The Registered Master Builders Association and New Zealand Specialist Trade Contractors Federation jointly provide a standard form of subcontract (informally known as SA-2017).

There is no requirement that English must be the language of the contract, although it is the predominant language used.

There are no restrictions on choice of law or venue for dispute resolution in the NZS suite of contracts. If not contractually specified by the parties, established private international law rules will need to be invoked to determine the venue and governing law.

How are contractors, subcontractors, vendors and workers typically paid and is there a standard frequency for payments?

Contractors, subcontractors and vendors of prefabricated, customised components for construction projects have a statutory right to progress payments under the Construction Contracts Act 2002. ‘Pay when paid’ arrangements are barred and have no legal effect.

Contracting parties may agree the number and frequency of progress payments. In the absence of any express agreement, payment claims can be made at the end of each month. Standard construction contracts generally provide for monthly claims, although the due date may vary. There are strict time requirements for responding to, and discharging, payment claims.

The method of payment can be agreed between the parties, although cash payments should be treated with caution and not used as a method to avoid payment of goods and services tax or other tax. Cheques are being phased out by banks as electronic transfers become the norm.

What is the typical contractual matrix for a major project in your jurisdiction in terms of the contractual relationships among the various construction project participants?

Owners and developers typically contract directly with a construction company, rather than through construction managers or trade contractors. For example, under NZS 3910, while a construction manager (the engineer to the contract, but not necessarily a chartered professional engineer) is appointed as the principal’s agent to manage the contract, the contractual relationship is directly between the principal and contractor. The contractor then subcontracts directly with specialist subcontractors.

An area that is continuing to develop is the use of alliance contracting, typically for large PPP infrastructure projects. In this regard, major construction companies with local expertise will frequently form joint ventures with foreign companies possessing specialist expertise, which, along with design consultants and key specialist subcontractors, form an ‘alliance’ of parties that contract with the pertinent public authority for the project.

Is there a formal statutory and regulatory framework for PPP and PFI contracts?

There is no specific legislative or regulatory framework for PPPs, which are typically only used for large-scale infrastructure projects. Examples include the construction of the Wiri Prison (completed in 2015), and the development and construction of the Transmission Gully highway near Wellington (which opened on 30 March 2022).

The Treasury’s National Infrastructure Unit provides guidance and advice on PPPs (including project agreement forms) on its website: PFI contracts are not typically used.

Are all members of consortia jointly liable for the entire project or may they allocate liability and responsibility among them?

In New Zealand, the term ‘joint venture’ (JV) has no precise legal definition and is not a recognised legal entity in its own right. A JV will generally be formed using one of the following legal structures:

The liability of each member of a JV will be determined by the legal structure chosen and the commercial arrangements between its members.

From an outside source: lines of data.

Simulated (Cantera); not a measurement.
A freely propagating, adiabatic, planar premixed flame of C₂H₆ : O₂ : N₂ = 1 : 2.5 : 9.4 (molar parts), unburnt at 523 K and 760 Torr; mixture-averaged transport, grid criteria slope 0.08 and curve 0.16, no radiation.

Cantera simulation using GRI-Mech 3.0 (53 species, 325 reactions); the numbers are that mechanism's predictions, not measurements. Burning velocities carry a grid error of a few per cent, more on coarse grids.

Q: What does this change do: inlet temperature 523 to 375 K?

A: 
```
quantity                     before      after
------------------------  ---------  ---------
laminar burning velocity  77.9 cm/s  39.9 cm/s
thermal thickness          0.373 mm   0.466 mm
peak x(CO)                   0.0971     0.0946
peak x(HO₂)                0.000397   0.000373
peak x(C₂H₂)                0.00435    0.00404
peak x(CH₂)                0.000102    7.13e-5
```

Where a company is established to form a JV, it is this entity that undertakes the project and assumes the legal liability, not the members individually. This allows the members to limit their exposure to liabilities and project losses. Liability for company directors will only arise in circumstances where directors have breached certain duties in the Companies Act 1993.

The situation is similar for LPs registered under the Limited Partnerships Act 2008. In the case of a company or LP, members may nevertheless become liable where they are required to provide guarantees on behalf of the company or LP.

A JV may also take the form of a legal partnership, either created expressly by the members or as deemed by the Partnership Law Act 2019. In contrast to a company or limited partners of an LP, the members of a legal partnership are jointly and severally liable and each member may bind the others subject to the laws of partnership.

Alternatively, a JV may be formed purely on a contractual basis between members. Under this form, the liability of each member will be subject to the provisions contained in the JV agreement together with any other agreements entered into with external third parties and the general law of contract.

Do local laws permit a contracting party to be indemnified against all acts, errors and omissions arising from the work of the other party, even when the first party is negligent?

The law permits a contracting party to indemnify the other party against acts, errors and omissions arising from the work of the indemnifying party. Normally, a head contractor indemnifies a principal for losses arising from acts, errors and omissions in the performance of the contractor’s scope of work (including the work of subcontractors). Commonly, subcontracts contain back-to-back indemnity provisions mirroring those provided to the principal by the head contractor.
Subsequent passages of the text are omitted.